Freedom of religion, a constitutional right in France, is not a right extended to Muslim women who wear a burqa. Yesterday France rejected a Muslim women's bid to become a citizen because she wears a burqa.
French authorities claim that the burqa is incompatible with the notion of Frenchness and contradicts the national value that seeks equality of the sexes.
Faiza M (32), as she is known publicly, was born in Morocco until she married a French national and moved to France in 2000. She has three children who were all born in France.
Faiza M. speaks French but because she told authorities that she lives in "total submission" to her husband it was deemed that this demonstrated "insufficient assimilation" into French life.

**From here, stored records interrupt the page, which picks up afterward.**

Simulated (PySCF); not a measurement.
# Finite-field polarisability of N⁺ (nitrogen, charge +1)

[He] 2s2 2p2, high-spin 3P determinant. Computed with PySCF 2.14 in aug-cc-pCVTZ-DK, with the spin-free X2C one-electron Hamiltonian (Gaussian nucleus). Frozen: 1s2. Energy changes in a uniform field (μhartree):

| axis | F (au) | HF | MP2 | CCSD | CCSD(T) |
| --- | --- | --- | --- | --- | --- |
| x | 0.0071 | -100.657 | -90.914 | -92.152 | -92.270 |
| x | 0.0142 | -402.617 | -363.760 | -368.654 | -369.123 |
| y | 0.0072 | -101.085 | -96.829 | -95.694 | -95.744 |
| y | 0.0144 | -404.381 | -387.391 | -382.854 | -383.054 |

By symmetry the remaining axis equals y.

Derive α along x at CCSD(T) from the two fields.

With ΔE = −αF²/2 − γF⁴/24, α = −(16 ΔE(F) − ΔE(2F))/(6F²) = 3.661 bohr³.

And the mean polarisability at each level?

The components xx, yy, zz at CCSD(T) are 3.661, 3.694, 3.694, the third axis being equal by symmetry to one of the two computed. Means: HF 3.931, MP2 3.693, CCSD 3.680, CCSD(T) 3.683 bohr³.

Faiza M. appealed the ruling saying that she lived in harmony with French values but the Council of State upheld the ruling.
The Council of State heard legal evidence that decribed Faiza M's life as under the control of her husband and other male relatives.
The thinking in this ruling strongly suggests that France has just ruled that patriarchy and French citizenship is incompatible.
Should we now expect that Christian or Jewish women, for example, who are married to domineering French men are barred from citizenship, naturalized, or other?
And what will the test be to determine insufficient integration?
This case illustrates rising intolerance toward Muslims in France and elsewhere in Europe (see proposed minaret ban in Switzerland).
It is also hardly ironic that the government seeks to punish a Muslim woman for not being French enough to live with her French husband and children.
France is a decidedly patriachal society that can hardly claim that women enjoy equal status with men as a general rule. Faiza M. was rejected because she is a Muslim woman who wears a burqa in a nation who mostly want Muslims to leave.
This case is about being anti-Islam and anti-Muslim. And this virulent bigotry is being carried out on the body of a Muslim woman.
So much for freedom, freedom of religion, fraternity, justice, and equality under the law.